This is a really interesting question for me, because I really enjoy discussing data science and data analysis. Some reasons I love data science:
- Discovering and uncovering patterns in the data through data visualization
- Finding and exploring unusual relationships between factors in a system using statistical measures
- Asking questions about systems in a data context – this is why data science is so hands-on, so iterative, and so full of throw-away models
Let me expand on each of these with an example, so that you get an idea.
Uncovering Patterns in Data
On a few projects, I’ve found data visualization to be a great way to identify hypotheses about my data set. Having a starting point such as a visualization for the hypothesis generation process makes us go into the process of building models a little more confidently. There’s the specific example of a time series analysis technique I used for energy system data, where using aggregate statistical measures and distribution fitting led to arbitrary and complex patterns in the data. Using time ordered visualizations helped me formulate the hypothesis in the correct way, and allowed me to build an explanatory model of the system.
Exploring Unusual Relationships in Data
In data science work, you begin to observe broad patterns and exceptions to these rules. Simple examples may be found in the analysis of anomalous behaviour in various kinds of systems. Some time back, I worked with a log data set that captured different kinds of customer transaction data between a customer and a client. These log data revealed unusual patterns that those steeped in the process could tell, but which couldn’t be quantified. By finding typical patterns across customers using session-specific metrics, I helped identify the anomalous customers. The construction of these variables, known as “feature engineering” in data science and machine learning, was a key insight. Such insights can only come when we’re informed about domain considerations, and when we understand the business context of the data analysis well.
Asking Questions about Systems in a Data Context
When you’re exploring the behaviour of systems using data, you start from some hypothesis (as I’ve described above) and then continue to improve your hypothesis to a point where it is able to help your business answer key questions. In each data science project, I’ve observed how considerations external to the immediate data set often come in, and present interesting possibilities to us during the data analysis. Sometimes, we answer these questions by finding and including the additional data, and at other times, the questions remain on the table. Either way, you get to ask a question on top of an answer you know, and you get to do an analysis on top of another analysis – with the result that you’ve composited different models together after a while, that give you completely new insights that you’ve not seen before.
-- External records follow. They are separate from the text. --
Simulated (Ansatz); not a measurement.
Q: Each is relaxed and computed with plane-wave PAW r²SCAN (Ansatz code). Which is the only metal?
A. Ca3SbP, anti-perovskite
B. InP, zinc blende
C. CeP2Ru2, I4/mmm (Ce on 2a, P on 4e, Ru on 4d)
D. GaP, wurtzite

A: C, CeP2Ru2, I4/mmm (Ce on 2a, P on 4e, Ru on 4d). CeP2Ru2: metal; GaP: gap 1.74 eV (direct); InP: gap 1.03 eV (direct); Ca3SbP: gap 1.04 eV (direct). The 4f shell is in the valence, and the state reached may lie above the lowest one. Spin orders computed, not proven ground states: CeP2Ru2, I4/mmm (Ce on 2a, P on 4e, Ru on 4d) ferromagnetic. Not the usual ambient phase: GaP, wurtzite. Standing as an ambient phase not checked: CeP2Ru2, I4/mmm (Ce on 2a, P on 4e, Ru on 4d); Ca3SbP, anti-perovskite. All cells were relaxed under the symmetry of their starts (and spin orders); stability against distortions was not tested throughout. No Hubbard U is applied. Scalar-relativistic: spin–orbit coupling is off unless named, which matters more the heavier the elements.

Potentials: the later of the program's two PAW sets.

All three patterns are exhilarating and interesting to observe, for data scientists, especially those who are deeply involved in reasoning about the data. A good indication of whether you’ve done well in data analysis is when you’re more curious and better educated about the nuances of a system or process than you were before – and this is definitely true in my case. What seemed like a simple system at the outset can reveal so much to you when you study its data – and as a long-time design, engineering and quality professional, this is what interests me a great deal about data science.